The young Margaret Price amd Yvonne Minton
MOZART: Così fan tutte, K. 588: Act I, Duet, Fiordiligi and Dorabella, "Ah guarda, sorella"
[A garden by the seashore. FIORDILIGI and DORABELLA are both gazing at miniatures hanging round their necks.]
FIORDILIGI: Ah tell me, sister,
If one could ever find
A nobler face,
A sweeter mouth.
DORABELLA: Just look,
See what fire
Is in his eye,
If flames and darts
Do not seem to flash forth!
FIORDILIGI: This is the face
Of a soldier and a lover.
DORABELLA: This is a face
both charming and alarming.
FIORDILIGI and DORABELLA: How happy I am!
If ever my heart
changes its affection,
may love make me
live in pain.
Margaret Price (s), Fiordiligi; Yvonne Minton (ms), Dorabella; New Philharmonia Orchestra, Otto Klemperer, cond. EMI, recorded Jan.-Feb. 1971
by Ken
No, we're not finished with Salome. I've just gotten sidetracked. Hey, as occasional visitors know, it happens. (Frequent visitors know that it happens, um, frequently.) What caused it this time was an unscheduled encounter with a composer who shares with Richard Strauss a particular gift of imagination: the ability to conjure a startling range of musics, which really is what our Salome explorations have been about. I've usually thought of it, especially in an operatic composer, as a remarkable range of empathy -- the ability to imagine all his characters from the inside. But what good is identifying with those characters if you don't have the ability to create them in arrestingly individual musical ways?
We're not going to get to our mystery composer this week, because I thought we needed to fix in our heads the musical identities of the singers who were featured in this unexpected encounter: the SATB quartet (as noted in the post title) of soprano Margaret Price, mezzo Yvonne Minton, tenor Alexander Young, and bass-baritone Justino Díaz. So that's really all we're going to do this week, hear some vocal samples. And I thought we'd do it in voice-range order, high to low. In fact, we've already heard today from our "S" and "A," both of whom, in further fact, have made frequent Sunday Classics appearances.
MARGARET PRICE, soprano
(1941-2011),
born in Blackwood,
Monmouthshire, South Wales
Boy, have we heard a lot of Dame Margaret! The retrospective series that followed her passing in 2011 extended to at least a ninth part, with at least one more promised therein, to be devoted to Price as song-singer; neither my memory nor the archives provide conclusive evidence as to whether this ever happened. (If it did, I can't trace it.)

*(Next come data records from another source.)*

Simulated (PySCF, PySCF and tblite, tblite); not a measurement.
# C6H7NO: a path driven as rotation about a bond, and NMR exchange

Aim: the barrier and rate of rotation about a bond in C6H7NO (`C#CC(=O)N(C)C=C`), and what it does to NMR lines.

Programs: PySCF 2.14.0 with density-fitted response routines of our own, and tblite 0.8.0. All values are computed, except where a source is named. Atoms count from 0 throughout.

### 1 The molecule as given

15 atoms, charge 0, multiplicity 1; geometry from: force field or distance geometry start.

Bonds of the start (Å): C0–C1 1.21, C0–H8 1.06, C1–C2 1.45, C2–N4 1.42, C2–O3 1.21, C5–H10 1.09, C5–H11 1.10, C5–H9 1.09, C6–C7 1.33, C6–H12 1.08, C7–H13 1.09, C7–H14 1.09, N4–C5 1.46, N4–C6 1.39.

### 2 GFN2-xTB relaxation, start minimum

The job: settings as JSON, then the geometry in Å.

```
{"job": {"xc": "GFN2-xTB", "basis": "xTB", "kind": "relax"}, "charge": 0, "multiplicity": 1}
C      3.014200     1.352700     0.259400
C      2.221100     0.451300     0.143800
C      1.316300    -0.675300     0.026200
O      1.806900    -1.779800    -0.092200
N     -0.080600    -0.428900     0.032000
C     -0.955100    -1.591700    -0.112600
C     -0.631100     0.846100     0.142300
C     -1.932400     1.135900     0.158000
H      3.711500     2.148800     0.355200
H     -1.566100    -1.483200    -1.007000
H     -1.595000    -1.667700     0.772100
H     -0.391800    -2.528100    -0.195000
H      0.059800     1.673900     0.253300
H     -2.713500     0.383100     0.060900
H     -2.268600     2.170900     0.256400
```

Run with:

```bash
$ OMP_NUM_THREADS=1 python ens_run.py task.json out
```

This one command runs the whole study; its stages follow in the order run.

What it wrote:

It's hard not to keep returning to her Fiordiligi in Otto Klemperer's 1971 recording of Così fan tutte, and I haven't tried very hard to resist. It was that recoding that made her an international sensation, and it's this earlier part of the Welsh soprano's career that's going to matter most for our present purposes. Not the very earliest part, which stretches back to 1962, when she made her operatic debut with Welsh National Opera as Cherubino in Mozart's Marriage of Figaro. The following year, at the ripe old age of 23, she made an unscheduled debut at Covent Garden, as a late replacement for Teresa Berganza, whom she was understudying. Then-Covent Garden music director Georg Solti apparently didn't want her in the company, saying she "lacks charm," and she was specifically contracted only for understudying.
Price continued to work on the voice, and kept at it after the period we're looking at. Evidence of her versatility is in a Mozart-aria LP she recorded, I believe after the Così with Klemperer, where she sings all three principal female roles from The Marriage of Figaro. Taking the arias in dramatic order, we start in Act II with her first operatic role, Cherubino (a notably earnest, un-cutesy one), and proceed through her eventual role, the Countess, in Act III to Susanna in Act IV.